1st Step: Get Some Penetrating Oil

  • In this step, you should pick an oil made for the specific job of loosening the bike parts.
  • Get the oil sprayed in the section that is connected to the crank arm.
  • Then, wait for about 10 minutes for it to sit in the area.
  • The time detail varies from oil to oil since others work faster than others. Your focus should be on the guidelines provided by the manufacturer.

2nd Step: Choose the Turning Direction

  • You need to determine and know the direction that the pedals should turn.
  • The right pedal, or the drive-side pedal, usually has a regular thread. To loosen it, turn it in a counter-clockwise direction.
  • The left pedal, which is on the non-drive side, should be turned clockwise if you are loosening it.

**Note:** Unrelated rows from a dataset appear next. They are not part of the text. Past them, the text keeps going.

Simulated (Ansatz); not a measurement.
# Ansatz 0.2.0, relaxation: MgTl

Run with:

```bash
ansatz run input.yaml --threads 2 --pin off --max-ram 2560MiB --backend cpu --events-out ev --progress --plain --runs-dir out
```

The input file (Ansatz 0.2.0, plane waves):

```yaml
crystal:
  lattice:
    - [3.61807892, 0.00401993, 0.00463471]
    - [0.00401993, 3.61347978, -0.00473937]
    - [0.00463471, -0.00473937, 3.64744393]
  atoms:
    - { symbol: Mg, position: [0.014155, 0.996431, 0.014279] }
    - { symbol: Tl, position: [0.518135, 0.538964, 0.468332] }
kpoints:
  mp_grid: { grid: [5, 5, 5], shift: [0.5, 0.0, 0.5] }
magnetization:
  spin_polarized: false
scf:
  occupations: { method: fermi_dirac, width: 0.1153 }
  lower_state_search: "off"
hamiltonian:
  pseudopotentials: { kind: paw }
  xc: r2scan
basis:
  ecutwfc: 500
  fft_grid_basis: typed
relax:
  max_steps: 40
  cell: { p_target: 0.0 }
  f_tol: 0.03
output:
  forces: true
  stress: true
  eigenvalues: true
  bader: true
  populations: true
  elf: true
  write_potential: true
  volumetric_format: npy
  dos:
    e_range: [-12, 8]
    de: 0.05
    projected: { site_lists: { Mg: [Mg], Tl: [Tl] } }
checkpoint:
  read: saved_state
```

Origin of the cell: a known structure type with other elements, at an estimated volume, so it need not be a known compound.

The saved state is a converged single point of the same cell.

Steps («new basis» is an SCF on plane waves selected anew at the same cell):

3rd Step: The 3 o’clock and 9 o’clock Positions

  • Now, ensure that the pedal on the right is aligned in the 3 o’clock position.
  • Then, get the left pedal (or the non-drive one) in the 9 o’clock position.
  • Once that is done, take a 15-millimeter open-end wrench or a 15-millimeter pedal wrench and place it on the pedal.
  • Then, press down on the wrench you are using. As guided by the specific thread, turn the wrench.

4th Step: Involving the Rubber Hammer

  • Get a rubber hammer and use it to tap the wrench’s bottom. You should go for this option if you lack a pedal wrench (and are using an open-end wrench). The caveat to this option is that you will not have as much leverage as you would if you had a pedal wrench.
  • Get the wrench secured and use the rubber hammer to tap it. This will make up for the leverage caveat. You will now be able to loosen the pedal.

How to Take Off Bike Pedals Without a Pedal Wrench

For a good number of times, you may not have the wrench with you. An emergency can come up in a place far away from your toolbox. It is good that you prepare for these kinds of times. This segment will look at how you can do the pedal removal when a wrench is not within reach.

1st Step: Get the Bike Positioned Accordingly

  • The exercise should commence by getting the bike in a position for the business. To do this, get the cycle to face its drive side or the side with the right pedal. If it is still difficult to figure out the position, turn the bike to the side with the chain and the chainset.
  • Then, ensure that the crank arm is turned to the 3-o’clock position.

2nd Step: Ensure that the Spanner is Inserted Where It Should Belong

  • Now, get the spanner and place it (on the surface) between the pedal’s body and the crank arm. From that position, you can now start the removal exercise.
  • Ensure that the spanner does not tamper with any of the other bike’s part since, naturally speaking, that is bound to happen.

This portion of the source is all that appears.